Back in the summer, I spotted a possible loop in the Aire valley, using the Leeds-Liverpool canal to head west from near Keighley and a stretch of the River Aire to return. There is a long lock-free pound on the canal, that stretches westward beyond Skipton, which promised a pleasant, portage-free paddle out to Kildwick, where I planned to portage down the hill to the river and head downstream to a get-out at East Riddlesden Hall and a short pull back up the hill to the start on the canal at Low Banks.
The Leeds Liverpool is a beautiful canal, traversing the Pennines. It contours high on the side of the Aire valley, and while that means no locks for miles, the Nicholson waterways guide does make mention of the numerous swing bridges that slow passage for narrowboats. Shouldn’t be a problem for a canoe though, I thought.
Just over the bridge at Low Banks is a handy pub with a carpark, so it was only a short carry to get the boat on the water. It was a calm, warm day, a bit overcast, but without a significant wind. Tailwinds are great for speeding your progress, but somehow a headwind on the outward leg often becomes a headwind when homeward bound too!
Pleasant canal-side housing ran for a short distance along the cut as I set out, but it wasn’t long before the rural nature of the canal asserted itself. Before that though came the first of the swing bridges – not too bad, a bit of a duck and glide, and I was through. A second followed soon after, again easily passed.

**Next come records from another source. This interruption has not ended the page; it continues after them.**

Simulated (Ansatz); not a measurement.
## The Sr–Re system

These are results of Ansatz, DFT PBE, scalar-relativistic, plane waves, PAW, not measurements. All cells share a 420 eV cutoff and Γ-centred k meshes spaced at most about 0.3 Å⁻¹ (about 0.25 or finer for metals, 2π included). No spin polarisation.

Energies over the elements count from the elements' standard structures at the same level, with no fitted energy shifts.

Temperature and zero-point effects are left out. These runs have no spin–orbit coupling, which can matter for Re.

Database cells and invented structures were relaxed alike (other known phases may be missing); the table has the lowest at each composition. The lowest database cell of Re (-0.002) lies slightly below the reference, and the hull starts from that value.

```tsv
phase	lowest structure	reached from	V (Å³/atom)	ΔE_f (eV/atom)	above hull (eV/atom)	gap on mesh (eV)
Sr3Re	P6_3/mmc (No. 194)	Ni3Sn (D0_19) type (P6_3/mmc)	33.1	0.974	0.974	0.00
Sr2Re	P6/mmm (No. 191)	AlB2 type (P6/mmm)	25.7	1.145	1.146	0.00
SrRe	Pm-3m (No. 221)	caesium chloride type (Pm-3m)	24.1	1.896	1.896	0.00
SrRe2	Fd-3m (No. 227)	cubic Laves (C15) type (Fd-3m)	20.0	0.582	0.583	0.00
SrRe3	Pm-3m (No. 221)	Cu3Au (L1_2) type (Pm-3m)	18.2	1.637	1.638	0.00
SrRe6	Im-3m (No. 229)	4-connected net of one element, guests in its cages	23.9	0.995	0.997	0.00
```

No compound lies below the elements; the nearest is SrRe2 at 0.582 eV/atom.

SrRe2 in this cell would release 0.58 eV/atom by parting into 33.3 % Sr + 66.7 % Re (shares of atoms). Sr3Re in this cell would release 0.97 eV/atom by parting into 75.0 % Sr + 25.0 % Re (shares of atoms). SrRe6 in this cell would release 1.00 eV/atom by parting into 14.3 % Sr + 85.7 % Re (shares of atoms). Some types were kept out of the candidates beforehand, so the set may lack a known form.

Trees overhung the water as I headed westward passed Low Wood Nature Reserve. There were one or two hired narrowboats on the water, returning to the marina at Silsden, but the towpath was busier than the water, with a handful of joggers and dogwalkers passing by.
A clump of ferns caught my eye. I have always loved the fractal geometry of fern fronds, and I enjoyed their reflections as they dipped into the water.
Rhododendrons and elderflower scattered amongst the trees were in full flower, adding a splash of colour to the uniform green of mid-summer woods.
As I approached the end of the woods, Booth Bridge spanned the cut. This was definitely going to be a bit tight. Offering the bow of the canoe up to the bridge, I found it was just a fraction too low, so I hauled the boat out and dragged it round the obstruction.
Before long, the views opened out, with small farms and fields scattered over the hillside. I had forgotten just how pretty upper Airedale is. The transition from town to country is very abrupt in these Pennine valleys, so even though I was only few miles from Keighley, I was indeed in a green and pleasant land.
Yellow flag lined the edges of the canal. Greylag geese lead their family into the meadows as I approached, and a heron closely watched me pass.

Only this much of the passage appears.